These results reflect a clear shift in the model’s behavior: the hybrid resampling and simpler features led to more selective, precise predictions, but at the cost of missing some true positives. The modest improvement in F1-score suggests this approach offers a more balanced model than the one used in Experiment One.
The set of experiments explored different strategies for improving classification performance on the Bank Marketing Dataset, with the primary challenge being a highly imbalanced target variable. Each model incorporated a distinct method for addressing this issue, including deeper trees, class weighting, sampling techniques, and feature engineering. While these adjustments produced variations in performance, the overall patterns reveal a limited capacity to achieve both high recall and high precision simultaneously.

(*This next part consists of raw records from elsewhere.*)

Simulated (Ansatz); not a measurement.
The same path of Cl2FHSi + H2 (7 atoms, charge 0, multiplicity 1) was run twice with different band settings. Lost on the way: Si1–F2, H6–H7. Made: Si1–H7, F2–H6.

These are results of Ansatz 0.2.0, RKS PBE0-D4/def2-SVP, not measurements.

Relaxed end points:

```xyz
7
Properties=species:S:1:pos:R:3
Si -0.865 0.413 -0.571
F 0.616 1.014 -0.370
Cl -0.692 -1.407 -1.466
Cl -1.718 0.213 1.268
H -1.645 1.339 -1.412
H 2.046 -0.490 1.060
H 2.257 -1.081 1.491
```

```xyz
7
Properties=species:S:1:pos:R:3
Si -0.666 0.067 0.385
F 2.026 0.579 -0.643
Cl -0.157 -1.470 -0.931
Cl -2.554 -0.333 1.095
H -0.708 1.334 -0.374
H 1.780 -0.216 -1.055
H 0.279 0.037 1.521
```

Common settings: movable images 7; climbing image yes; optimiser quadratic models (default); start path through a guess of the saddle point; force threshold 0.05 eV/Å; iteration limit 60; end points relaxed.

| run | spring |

The Decision Tree models provided useful baselines but highlighted the trade-off between model complexity and generalization. Deeper trees increased recall but at the cost of precision, while class weighting modestly improved recall without significantly affecting precision. These models struggled to generalize, often overfitting to the training data.
Random Forests improved overall stability and delivered better balance across metrics, particularly when combined with upsampling. Still, neither Random Forest configuration overcame the precision-recall trade-off. Feature engineering offered minor improvements in recall but did not produce meaningful gains in AUC.
AdaBoost models produced the most polarized results. The version with numeric transformations and engineered features achieved the highest recall and AUC, indicating a stronger bias toward identifying positive cases. In contrast, the simplified AdaBoost model with SMOTE and downsampling achieved the highest precision, favoring conservative predictions. These results suggest that boosting emphasizes recall at the cost of false positives unless constrained by simplified inputs and balanced training data.
In conclusion, while each modeling choice influenced the bias-variance trade-off differently, none of the approaches consistently delivered strong enough performance to justify deployment. The performance limitations suggest that future work should prioritize testing more advanced classifiers and exploring ways to enhance data quality and feature richness, particularly for the underrepresented class. Without these improvements, further optimization of current models is unlikely to yield substantial gains.